Tozer wryly mocks the notion that God guilts people: that Jesus guilts people about them not loving him by telling them all of the things that he has done for them.  For Tozer, God is happier and more level-headed than that.  Yet, on page 210, Tozer appears to embrace the approach that he criticizes when he says: “The soul that can scorn such infinite, emotional, eager love as this, the soul that can trample it down, turn away from it and despise it, will never enter God’s heaven—-never.”  Tozer then goes on to provide a reasonable explanation about why people go to heaven and hell: these places are a continuation of their present outlooks and lifestyles.  (That makes some sense, but I would question the implication that non-believers would fail to appreciate a world of love, which heaven will be, whereas believers would automatically appreciate it.)  But Tozer on page 210 does seem to use the sort of guilt-tripping that he criticizes.

Tozer appears to embrace negative theology in parts of this book.  He thinks that God is so beyond our comprehension, that we can often only say what God is not, rather than what God actually is.  Tozer also talks about different images of God, which seems to acknowledge some subjectivity in theology.  Yet, Tozer does believe that there are right answers and that people can actually know God, and he even makes positive claims about God’s psychology: God is a happy God, for instance.  Tozer perhaps would have done well to have attempted to iron out these tensions.  At the same time, this book is humbler than other Tozer books that I have read.  It is still dogmatic, yet Tozer acknowledges his limitations and when he is offering his opinion about what God is like.  In that respect, the book is refreshing.

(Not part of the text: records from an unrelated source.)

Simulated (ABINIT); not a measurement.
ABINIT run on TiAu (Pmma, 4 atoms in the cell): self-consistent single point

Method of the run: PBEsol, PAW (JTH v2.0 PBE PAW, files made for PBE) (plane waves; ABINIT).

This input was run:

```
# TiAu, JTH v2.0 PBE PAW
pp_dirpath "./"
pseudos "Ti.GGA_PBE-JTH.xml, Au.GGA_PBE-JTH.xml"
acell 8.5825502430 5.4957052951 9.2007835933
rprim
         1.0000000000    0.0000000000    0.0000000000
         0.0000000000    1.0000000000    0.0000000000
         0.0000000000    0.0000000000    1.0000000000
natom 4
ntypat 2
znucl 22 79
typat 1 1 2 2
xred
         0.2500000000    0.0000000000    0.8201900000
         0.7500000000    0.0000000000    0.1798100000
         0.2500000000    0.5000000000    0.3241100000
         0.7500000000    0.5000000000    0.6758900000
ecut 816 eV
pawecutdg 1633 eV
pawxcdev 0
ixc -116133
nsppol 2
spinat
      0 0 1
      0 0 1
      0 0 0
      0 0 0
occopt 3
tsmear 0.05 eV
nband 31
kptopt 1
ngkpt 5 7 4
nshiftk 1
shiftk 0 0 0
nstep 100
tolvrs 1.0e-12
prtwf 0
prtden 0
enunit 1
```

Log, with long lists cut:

Tozer does well to treat God as a unitive personality, as opposed to a being with different or contradictory attributes.  A number of evangelicals say that God is loving, but God is also just and holy, as if these attributes are dramatically different from each other.  Tozer, by contrast, has an interesting discussion on pages 197-198 about God’s attributes in the damnation of sinners.  He states: “I believe that at the end of time, when we know as we are known (see 1 Corinthians 13:12), it will be found that even the damning of man is an expression of the love of God as certainly as the redeeming of man.”  Tozer should have spent more time explaining this and offering a unitary, integrative picture of God’s personality, one in which love and justice reinforce one another.  On some level, Tozer does make the argument that unrepentant sinners would be unhappy in heaven, which may lean in the direction of arguing that God is loving even towards the sinners God damns; at the same time, though, Tozer also says that unrepentant sinners will be unhappy in hell!  (I should note that Tozer covers God’s justice and holiness in the first volume, which I have not yet read.)

My questions notwithstanding, this book is an edifying and thoughtful read.

I received a complimentary copy of this book from the publisher (Moody Press).  My review is honest.